>>150535569
Of course, Arteta's footballing philosophy is also laden with his own insecurity. His best friend from childhood was Xabi Alonso; the two grew up in San Sebastian, dreaming of playing for Real Sociedad together. At first it appeared that fortune favoured Arteta when he earned a contract to play and train at Barcelona's famous La Masia academy. He befriended Xavi Hernandez and Andres Iniesta, two future legends of the game who would establish themselves as the greatest midfield partnership of the 21st century for club and country. Arteta believed that he would join Alonso, Xavi and Iniesta, but what followed was a series of heartbreaks, setbacks and blunders. Good loan spell at PSG, rejected their contract offer to try and make it at Barcelona, failed and was sold to Rangers, moved to his hometown club of Real Sociedad hoping play alongside his best friend only for him to be sold to Liverpool that same summer, failed to establish himself as a starter for Real Sociedad, loaned out to Everton, rebuilt his career, got called up to the Spanish national team but tore his ACL and never got called up again, watched all his friends revolutionise football between 2008-2012 and win the World Cup while he peaked as an FA Cup winner and Everton legend.
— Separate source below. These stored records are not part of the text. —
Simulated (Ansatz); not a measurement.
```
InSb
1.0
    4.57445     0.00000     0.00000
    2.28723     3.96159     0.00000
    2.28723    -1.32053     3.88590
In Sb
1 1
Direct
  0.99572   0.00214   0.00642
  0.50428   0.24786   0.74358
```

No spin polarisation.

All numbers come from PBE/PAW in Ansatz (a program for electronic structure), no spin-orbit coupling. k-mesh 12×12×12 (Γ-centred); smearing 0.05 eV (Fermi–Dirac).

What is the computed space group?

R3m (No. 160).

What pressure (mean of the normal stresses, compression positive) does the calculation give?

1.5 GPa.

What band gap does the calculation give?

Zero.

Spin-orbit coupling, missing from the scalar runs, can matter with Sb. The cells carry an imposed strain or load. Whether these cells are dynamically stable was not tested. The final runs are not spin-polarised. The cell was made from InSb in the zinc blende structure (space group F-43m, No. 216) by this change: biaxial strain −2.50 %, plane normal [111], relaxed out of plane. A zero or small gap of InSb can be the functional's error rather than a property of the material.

Rejected by his own compatriots who played jogo bonito and won it all (mostly Barcelona and Spain), taken in by those who play defensive, ugly, dour, pragmatic football (Rangers, Moyes' Everton). Woefully insecure about his achievements not matching his own perceived talents. This is what drives Mikel Arteta and informs his mindset and footballing philosophy.
When you begin to analyse Mikel Arteta and the retarded freaks who worship him through a Jungian or Freudian psychosexual lens, it all makes perfect sense.